ESG reporting is becoming increasingly important for companies in light of the growing focus on sustainability, which affects all stakeholders, from regulators and companies to financial institutions and consumers.
For many companies, including SMEs, this is no longer a matter of choice: the adopted Corporate Sustainability Reporting Directive has increased the number of companies obliged to publish their ESG reports. Due to the heterogeneity of the parameters to be monitored – this refers to environmental, social and governance aspects of the business – the process is proving to be difficult and time-consuming.
That is why more and more companies are turning to Synesgy, a solution that automates and certifies the process, providing detailed information that not only helps companies determine their current situation but also guides them on the path to improving their sustainability performance.
ESG reporting: why it is no longer optional for SMEs
No company can afford not to monitor its sustainability performance, and that includes SMEs. While many small companies are still in the early stages of ESG reporting, large companies have long been urged to optimise their sustainability processes.
This also means taking a look at what is happening along the supply chain, which often consists of small businesses. For the latter, therefore, ignoring ESG reporting means running the risk of excluding themselves from important opportunities for cooperation. But not only that, because the increasing demand for corporate environmental performance makes ESG reporting an important opportunity to promote one's own brand identity.
How to increase competitiveness through ESG reporting
ESG reporting also takes into account many aspects of companies that are strategic to the competitiveness of the business model. It can emphasise not only the aspects that endanger the company – for example, its procurement strategy – but also many different areas related to its competitiveness (for example, employee turnover).
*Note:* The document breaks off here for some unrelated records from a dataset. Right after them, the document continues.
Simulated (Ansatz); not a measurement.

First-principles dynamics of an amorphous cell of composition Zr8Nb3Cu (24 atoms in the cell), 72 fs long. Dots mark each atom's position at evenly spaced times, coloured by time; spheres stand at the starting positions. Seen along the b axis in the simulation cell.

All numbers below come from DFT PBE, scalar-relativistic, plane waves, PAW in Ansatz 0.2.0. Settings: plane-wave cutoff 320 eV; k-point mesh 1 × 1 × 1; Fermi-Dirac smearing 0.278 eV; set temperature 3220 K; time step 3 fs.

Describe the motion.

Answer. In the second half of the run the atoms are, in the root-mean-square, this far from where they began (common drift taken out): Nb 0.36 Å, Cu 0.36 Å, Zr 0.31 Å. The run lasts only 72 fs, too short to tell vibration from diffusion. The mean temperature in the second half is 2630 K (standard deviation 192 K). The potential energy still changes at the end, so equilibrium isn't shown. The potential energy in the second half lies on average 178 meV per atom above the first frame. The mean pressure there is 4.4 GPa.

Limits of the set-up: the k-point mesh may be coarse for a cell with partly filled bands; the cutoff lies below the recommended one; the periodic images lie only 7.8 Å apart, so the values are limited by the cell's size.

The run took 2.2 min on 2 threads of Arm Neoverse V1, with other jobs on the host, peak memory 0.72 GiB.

ESG reporting is therefore a compass that can help companies find the right path to ensure that they have a sustainable and long-term competitive business model.
It all starts with data, which must be accurate, up to date and comply with internationally recognised standards. Standards are actually crucial for ESG reporting because, on the one hand, they certify the validity of the information and, on the other, they provide a common measuring tool that makes it possible to compare ESG performance.